INTERVIEWS OF EVACUEES BY BRITISH INTELLIGENCE
Following official orders, British intelligence interviewed evacuees from East Pakistan, focusing on those who seemed reliable. In April, A. J. Collins of the Dacca High Commission interviewed some British citizens who escaped from different parts of East Pakistan in several ways (FCO 37/895, 1971e). Interviewed in London on 1 April, Miss Le Queens of the Baptist mission in old Dacca confirmed that the villages on the bank opposite Dacca had all been burned. In her statement she described the condition of the minority community of East Pakistan. She said that in the old town some 300-400 Hindus were in Saint Gregory’s Catholic School, and the army took as many as they could fit in a truck to Jagannath College where they were all shot (FCO 37/895, 1971d). The Hindus of East Pakistan, branded by the Pakistani army as “the enemy of the country,” were targeted and killed extensively, and these reports proved it.

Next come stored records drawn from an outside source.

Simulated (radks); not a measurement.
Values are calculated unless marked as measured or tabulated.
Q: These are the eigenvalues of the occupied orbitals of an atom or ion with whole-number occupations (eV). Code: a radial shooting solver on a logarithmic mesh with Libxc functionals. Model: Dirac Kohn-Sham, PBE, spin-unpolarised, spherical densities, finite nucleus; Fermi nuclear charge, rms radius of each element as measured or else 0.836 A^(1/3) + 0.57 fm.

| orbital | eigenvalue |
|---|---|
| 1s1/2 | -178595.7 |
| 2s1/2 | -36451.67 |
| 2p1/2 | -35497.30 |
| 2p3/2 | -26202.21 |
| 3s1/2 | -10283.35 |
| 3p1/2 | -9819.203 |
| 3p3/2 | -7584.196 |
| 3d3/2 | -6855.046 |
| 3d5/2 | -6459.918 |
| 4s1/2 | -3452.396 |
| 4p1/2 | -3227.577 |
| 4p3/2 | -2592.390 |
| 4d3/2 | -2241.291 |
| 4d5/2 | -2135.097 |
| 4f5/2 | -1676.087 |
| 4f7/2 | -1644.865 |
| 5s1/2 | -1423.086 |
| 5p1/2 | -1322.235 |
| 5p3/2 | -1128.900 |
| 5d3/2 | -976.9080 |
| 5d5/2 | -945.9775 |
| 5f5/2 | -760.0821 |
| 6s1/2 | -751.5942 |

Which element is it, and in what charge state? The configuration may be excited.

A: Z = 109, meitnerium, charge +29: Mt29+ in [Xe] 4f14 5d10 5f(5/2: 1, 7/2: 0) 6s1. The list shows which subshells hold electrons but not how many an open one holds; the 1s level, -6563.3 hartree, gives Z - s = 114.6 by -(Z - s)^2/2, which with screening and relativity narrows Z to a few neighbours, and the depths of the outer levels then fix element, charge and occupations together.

Mr. Longwill, the former Head of the James Finley and Company office in East Pakistan, left Dacca on 28 March. Longwill was also the President of the UK Association of Pakistan. He recounted that Iqbal Hall and other residences at Dacca University, and the East Pakistan Rifles headquarters, were all attacked. He believed that nearly 100 were dead there. He also added that inexcusably punitive expeditions were sent down into old Dacca to kill a lot of people (FCO 37/895, 1971b). Graham Halt, field manager of Hunting technical services, and his wife Elizabeth Halt had a rough time in March and April. They were trapped at Bogra when fighting broke out on 25 and 26 March. After unpleasant adventures they managed to escape over the Indian border (FCO 37/895, 1971f). Another evacuee, Mr. Grech, who had lived in East Pakistan for many years and could speak fluent Bengali, was a reliable reporter of the current situation to officials, and described the same thing (FCO 37/888, 1971b).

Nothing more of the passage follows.